KYIV -- Ukraine's parliament has passed a bill that backers, including President Poroshenko, say will help Kyiv restore control over areas in the east that are held by Russia-backed separatists.

The bill, which has been the subject of tension and demonstrations in a country whose stability has been undermined by nearly four years of war, was adopted with support from 280 lawmakers in the 450-seat Verkhovna Rada on January 18.

It goes to Poroshenko, who backed the legislation and celebrated its passage in social-media posts after the vote.

"We will continue to pave the way for reintegration of the occupied Ukrainian lands through political and diplomatic steps," Poroshenko wrote on Twitter.

ALSO READ: The Problems Critics Have With Ukraine's 'Occupied Territories' Bill

Moscow said that the draft amounted to preparation for war.

​The bill labels Russia an "aggressor" and the separatist-held parts of the Donetsk and Luhansk provinces -- part of what is known as the Donbas -- as "temporarily occupied territories."

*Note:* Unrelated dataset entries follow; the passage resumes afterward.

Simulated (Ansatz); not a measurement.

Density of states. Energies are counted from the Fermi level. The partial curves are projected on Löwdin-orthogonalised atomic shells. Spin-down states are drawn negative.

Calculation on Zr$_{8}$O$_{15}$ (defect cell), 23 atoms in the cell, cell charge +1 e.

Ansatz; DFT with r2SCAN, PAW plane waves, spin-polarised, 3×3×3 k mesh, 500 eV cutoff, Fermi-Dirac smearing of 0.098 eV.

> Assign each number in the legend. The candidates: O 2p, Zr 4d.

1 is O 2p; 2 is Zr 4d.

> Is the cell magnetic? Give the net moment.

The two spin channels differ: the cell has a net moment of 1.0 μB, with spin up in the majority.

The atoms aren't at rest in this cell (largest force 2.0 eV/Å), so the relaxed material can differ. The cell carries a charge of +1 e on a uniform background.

That is the same designation given previously to Crimea, the Black Sea peninsula that Russia seized in 2014.

Ukrainian President Petro Poroshenko
Ukrainian President Petro Poroshenko

In his tweet, Poroshenko called the bill's passage "a signal for the Donbas and for Crimea: You are an inseparable part of Ukraine."

The bill makes no reference to the European-backed peace deal known as the Minsk accord, leaving questions about whether it could further complicate efforts to implement the February 2015 agreement aimed at ending the war in eastern Ukraine.

The pact obliged Kyiv to adopt legislation granting substantial autonomy to the separatist-held regions -- an idea that has come under fire from many politicians in Ukraine.

Separatist leaders in eastern Ukraine and pro-Kremlin politicians in Moscow claimed that the bill would badly undermine the Minsk pact, whose implementation has been described by the United States and the European Union as a condition for lifting sanctions against Russia.

"Kyiv has gone from sabotaging the Minsk agreements to burying them," said Konstantin Kosachyov, chairman of the foreign affairs committee in the Russian parliament's upper house.

The Russian Foreign Ministry later said in a statement, "You cannot call this anything but preparation for a new war," and warned that the bill "risked a dangerous escalation in Ukraine with unpredictable consequences for world peace and security."

Language regarding the Minsk accords was removed after much debate ahead of the first reading of the bill.

More than 10,300 people have been killed in eastern Ukraine since April 2014 in the conflict, which erupted as Russia fomented separatism after Moscow-friendly President Viktor Yanukovych was pushed from power by huge pro-European protests in Kyiv.

The Ukrainian military said on January 18 that one soldier had been killed in eastern Ukraine in the previous 24 hours.

The bill supports a ban on trade and a transport blockade of the east that has been in place since 2017. Under the legislation, the only separatist-issued documents that Ukraine would recognize are birth and death certificates.

The Associated Press cited Volodymyr Fesenko, head of the Penta research center think-tank in Kyiv, as saying the main purpose of the bill is to defend Ukraine's interests in international courts.

Ukrainian political analyst Kyrylo Sazonov told RFE/RL that the bill "puts a trump card into the hands of our diplomats in international negotiations."

"It recognizes the occupation of our territory, meaning that from now on Russia is responsible for everything that is happening on this territory -- for water supplies, gas supply, pensions, food supplies." Sazonov added. “[Russia] will now be responsible for rights violations against any individual there.”

However, Kostyantyn Matviyenko of the Gardarika consulting group said that the draft would have almost “no practical consequence.”